1.1560757-1967153124
The supply-demand equation in Abu Dhabi’s property market adds up to 1.9 families for every dwelling, on average, with both apartments and houses being divided up and leased. Image Credit: Ahmed Kutty/Gulf News

Abu Dhabi: Residential rates went up three per cent on average in the second quarter of this year, compared to the first quarter, and are expected to rise further as limited new supply enters the Abu Dhabi market, according to MPM Properties.

In its latest report, issued on Monday, MPM Properties, the real estate arm of Abu Dhabi Islamic Bank, said rents have increased by 10 per cent year-on-year over the same period last year.

In Q2 2015, 1,647 units entered the market, bringing this year’s addition to 2,397 units, with another 4,200 expected to be completed by the end of the year.

The 2015 supply represents a 2.9 per cent increase in total housing stock in the capital — the lowest level of increase for five years as the average annual growth has been around five per cent.

Mathew Green, head of research at CBRE, a commercial real estate adviser, said the fall in oil prices and the resulting slowdown in hiring plans were behind lower growth rates in the market.

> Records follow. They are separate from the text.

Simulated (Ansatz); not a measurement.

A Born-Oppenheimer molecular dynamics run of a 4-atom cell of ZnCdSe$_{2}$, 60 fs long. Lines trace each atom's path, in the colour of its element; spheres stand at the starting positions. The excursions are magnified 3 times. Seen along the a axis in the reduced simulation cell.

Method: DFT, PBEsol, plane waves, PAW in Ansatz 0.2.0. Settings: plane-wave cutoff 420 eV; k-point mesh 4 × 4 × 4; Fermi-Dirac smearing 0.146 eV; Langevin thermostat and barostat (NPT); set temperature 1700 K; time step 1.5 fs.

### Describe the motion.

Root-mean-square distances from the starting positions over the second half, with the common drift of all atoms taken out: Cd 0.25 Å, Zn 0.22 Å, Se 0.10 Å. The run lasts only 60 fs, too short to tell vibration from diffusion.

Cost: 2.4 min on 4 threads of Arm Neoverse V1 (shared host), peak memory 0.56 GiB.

“During the last year, quarterly increases have generally ranged between two and three per cent, so this continues in Q2, although I think we will start to see this level of growth drop down further as we move through the rest of 2015. That’s just a reflection of the expected fallbacks in certain sectors, and a general stability within the market,” he said.

Green added that the lack of future supply would help stabilise the market in the face of slower demand.

In the residential sales sector, prices went down by one per cent quarter-on-quarter, signalling a slowdown in demand, MPM’s report said. Sales volumes were driven by institutional investors, as individual investors showed limited interest in Q2 2015.

Overall sales prices have declined by 10-13 per cent from their peak in the third quarter of 2014, with Saadiyat Beach Residence being the only exception with an eight per cent increase.

Paul Maisfield, chief executive officer of MPM Properties, said that the off-plan market has continued to witness strong investor interest, as developers like Aldar Properties and Bloom Properties recorded high sales volumes.

“[Such sales volumes] clearly highlight that a larger investor base can be attracted if lower down-payment options are offered as compared to the 25 per cent down payment currently required for completed units from buyers seeking mortgage,” Maisfield said.

He added, “Abu Dhabi’s market is maturing quickly and the free-zones continue to attract new businesses to Abu Dhabi. In addition, gross residential yields are stabilising between 6.5 to 7.5 per cent, which is attractive to most investors.”

CBRE’s Green also said that external factors such as the stronger dollar, and uncertainty in Russia and Greece were harming inward investments. He expected the next 12 months to be flat across all sectors.

In the office segment, MPM Properties said that the market was likely to remain relatively inactive this year, due to weaker demand from the government sector and overall global economic sentiment.

However, Abu Dhabi’s free-zones are attracting new entities, with Abu Dhabi Global Market expected to play a significant role in attracting select fortune 500 companies into the capital.